The study spans the teachings of two curriculums. The first is the Mat-Su Borough School District-mandated Full-Option Science System (FOSS). The second is the JASON Project, which was created by Dr. Robert Ballard and is a partnership between the Sea Research Foundation and National Geographic.
Both are great programs, Willow Elementary principal Andy McDermott said.
“The FOSS program is hands-on, but the JASON Project has some neat stuff,” he said. “The kids get a chance to dialog with scientists who are out in the field.”
McDermott said he and Bounds talked about the program last year and decided this year to put it on top of the FOSS curriculum. McDermott said the two tie in well with each other.
“It is a different way of presenting some of the same material,” he said. “So they get it in FOSS once and they get it a second time in the JASON stuff.”
Mat-Su School District policy mandates teachers teach a certain curriculum.
“Which we do,” McDermott said, adding Bounds had experience teaching the JASON Project in another school district and she wanted to add it to her classroom here. “This is our first year doing it, and I think we are the only school in the district using the JASON Project as a supplement to the FOSS system.”
McDermott also said that Bounds has done a lot to get the science education integrated into the district’s adopted curriculum.

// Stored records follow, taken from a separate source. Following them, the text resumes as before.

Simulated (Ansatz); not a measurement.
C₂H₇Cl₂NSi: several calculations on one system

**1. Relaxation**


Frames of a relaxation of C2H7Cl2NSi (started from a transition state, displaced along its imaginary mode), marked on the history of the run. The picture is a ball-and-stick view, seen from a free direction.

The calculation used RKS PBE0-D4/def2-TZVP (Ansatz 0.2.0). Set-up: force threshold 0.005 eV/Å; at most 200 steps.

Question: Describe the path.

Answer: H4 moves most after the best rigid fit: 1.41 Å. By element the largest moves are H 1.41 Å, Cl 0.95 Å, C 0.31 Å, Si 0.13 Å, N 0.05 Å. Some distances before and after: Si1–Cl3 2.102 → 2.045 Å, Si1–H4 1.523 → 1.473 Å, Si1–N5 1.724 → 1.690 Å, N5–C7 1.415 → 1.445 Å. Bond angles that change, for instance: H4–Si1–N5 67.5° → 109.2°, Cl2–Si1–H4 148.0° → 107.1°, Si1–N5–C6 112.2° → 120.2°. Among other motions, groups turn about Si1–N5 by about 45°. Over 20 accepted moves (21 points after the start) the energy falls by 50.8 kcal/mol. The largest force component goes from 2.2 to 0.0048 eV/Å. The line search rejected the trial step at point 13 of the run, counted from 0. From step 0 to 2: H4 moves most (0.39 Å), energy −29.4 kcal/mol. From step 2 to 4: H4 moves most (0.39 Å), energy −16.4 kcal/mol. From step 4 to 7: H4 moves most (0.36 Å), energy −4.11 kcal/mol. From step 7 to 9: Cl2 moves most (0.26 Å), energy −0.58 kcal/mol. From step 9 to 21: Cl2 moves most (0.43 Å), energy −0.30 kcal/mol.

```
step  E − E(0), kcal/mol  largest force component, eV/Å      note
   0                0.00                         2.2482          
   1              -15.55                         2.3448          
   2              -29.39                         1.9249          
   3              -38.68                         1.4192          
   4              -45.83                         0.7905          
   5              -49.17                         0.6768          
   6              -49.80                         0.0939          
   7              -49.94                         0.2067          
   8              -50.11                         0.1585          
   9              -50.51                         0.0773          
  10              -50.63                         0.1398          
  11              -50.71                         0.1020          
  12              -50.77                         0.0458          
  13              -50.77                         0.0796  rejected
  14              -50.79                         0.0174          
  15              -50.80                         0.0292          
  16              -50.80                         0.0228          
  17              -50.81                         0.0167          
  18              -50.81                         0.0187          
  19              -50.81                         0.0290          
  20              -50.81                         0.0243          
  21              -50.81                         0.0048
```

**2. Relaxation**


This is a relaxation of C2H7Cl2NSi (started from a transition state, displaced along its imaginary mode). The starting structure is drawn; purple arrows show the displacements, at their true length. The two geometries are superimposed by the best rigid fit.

“She purchased the program on her own with her own money,” he said. “She has really gone out of her way and put a lot of extra time into making it work.”
Bounds first saw the JASON Project in action when her son was in eighth grade.
“His science teacher was using the JASON Project and was taking kids on a field trip and asked for parents to help. So I went along,” she said.
What she saw amazed her. “We went to SeaWorld and on a huge theater screen we watched him (Dr. Ballard) discover two worms in the Sea of Cortez.”
Bounds knew that seeing things happen live was a great way to help students connect the dots of science. She reiterates, however, that FOSS science is a great system. But without another avenue, students are only reading about something someone did and are not getting to talk to scientists on the computer while they are doing it or seeing how it applies to where they live in the world.
The programs mesh together, Bounds said. FOSS has a lot of activities the kids do with water, but it is all done in the classroom. The JASON Project helps tie the classroom to the real world.
“It makes all the things we are learning in FOSS connect with all of the thing we are seeing out in the real world. It’s that real world science as opposed to just classroom activity,” she said.
Bounds believes if you give students something tangible, they are more likely to understand it and stay interested.
“If you can make it real, then they connect to it,” Bounds said. “Then they get it. By doing it and seeing it you can make it real.”
That is what Bounds hopes to accomplish with the field trip to Willow Lake.
“When we get to the lake the students are going to be making notations about the area they are in,” she said. “They are going to measure the temperature of the water, the speed of the current and so forth. They will look at the sediment at the edge of the water and beside the water and see what they have there.”
She said what she is trying to do is get her students interested in learning more about the nearby lake and how that can be applied to what they have been studying.
“Hopefully, what will happen is the things we talked about and learned today will stay with them and they will look at things differently,” she said.
For student Keliah Young, it was a lot better than being buried in a book.
“It was fun and we learned a lot today,” she said. “I think we learned more by going out there.”
Young said it was neat how they used an orange to measure the speed of the current.
Classmate Jessie Newman agrees. “I like this kind of science better than doing bookwork.”
Once all their information is compiled and checked, students will send it back to the JASON Project where it will be entered into the worldwide network of information that has been collected by kids for a number of years. This added bonus gives students ownership in what they are doing, Bounds said. Not only are they doing science, they are contributing information to science and the Jason Project.
For Bounds, the two curriculums are a great way of grabbing students’ interest, a way to help them connect the dots in science.
“You want to open up the door for them to pursue inquiry of their own, for them to generate questions,” she said. “And for them to answer their own questions through discovery.”